A House With a Diary - 526 Citizen Street
- story and photos by Ellis Anderson
When Patricia and Chris Cheek purchased the historic house at 526 Citizen Street in 2014, they discovered it contained items left behind by former owners. For instance, there are several framed photographs of two WWI pilots, standing beside their plane. There’s an entire library of antique books and records. And most fascinating of all, they found a house diary, begun in the 1940s.
The diary contained a landscape plan, showing the location of trees and shrubs now grown to majestic maturity. It mentions repairs and modifications to the house and introduces the men who did the work. The journal also lists the guests for annual holiday gatherings, as well as the dishes they were served. Yet, an easy-to-miss, one-line entry is the showstopper for local historians:
At Home in the Bay
The entry a few days before reads: Getting ready for E&E weekend!

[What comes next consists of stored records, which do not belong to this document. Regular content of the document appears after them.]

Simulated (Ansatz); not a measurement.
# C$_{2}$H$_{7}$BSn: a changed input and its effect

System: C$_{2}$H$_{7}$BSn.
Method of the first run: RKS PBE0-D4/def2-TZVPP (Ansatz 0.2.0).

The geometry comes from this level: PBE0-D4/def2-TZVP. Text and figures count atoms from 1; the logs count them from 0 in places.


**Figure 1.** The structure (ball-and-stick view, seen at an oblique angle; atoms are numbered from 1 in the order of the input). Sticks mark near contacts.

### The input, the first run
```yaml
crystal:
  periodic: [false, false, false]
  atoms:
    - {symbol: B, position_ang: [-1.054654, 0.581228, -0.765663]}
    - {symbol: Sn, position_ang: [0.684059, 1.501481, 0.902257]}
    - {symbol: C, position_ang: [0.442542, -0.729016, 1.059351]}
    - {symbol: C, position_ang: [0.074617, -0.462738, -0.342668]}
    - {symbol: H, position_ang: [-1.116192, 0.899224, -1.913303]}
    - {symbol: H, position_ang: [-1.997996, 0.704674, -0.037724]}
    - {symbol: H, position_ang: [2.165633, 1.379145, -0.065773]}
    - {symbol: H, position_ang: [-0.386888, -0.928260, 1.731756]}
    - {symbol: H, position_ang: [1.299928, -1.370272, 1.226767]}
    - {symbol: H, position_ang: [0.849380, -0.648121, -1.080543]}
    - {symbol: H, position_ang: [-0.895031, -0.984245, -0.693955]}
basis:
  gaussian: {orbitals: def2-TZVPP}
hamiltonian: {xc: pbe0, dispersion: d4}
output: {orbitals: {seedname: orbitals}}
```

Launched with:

While she must have been friends with the owners at the time, Dr. Roy Turner and his wife, Welty would have had her pick of coast hosts she could have visited. Yet, she brought Elizabeth Bowen to this particular house.
It’s easy to see why. While it’s only a short stroll to the beach and the Old Town commercial district, walking the grounds of 526 Citizen, one has the illusion of being in the remote countryside. The high ceilings, generous windows and French doors make the house seem like a comfortable pavilion, a place built specifically to make appreciation of nature easier.
When Welty visited, the Turners were calling the house – along with its three acres and two ponds - “Youpon Hedges.” The reason is obvious. The Cheeks estimate that between thirty to forty Youpon Hollies are planted on the property, most of them tree sized by now.
It’s a sure bet that if Welty were to visit today, she’s be spending most of her time on a grand screened porch that didn’t exist at the time of her visit. Its construction was the first project the Cheeks tackled after they bought the house. It’s almost impossible now to imagine the house without it, the mesh is seamless.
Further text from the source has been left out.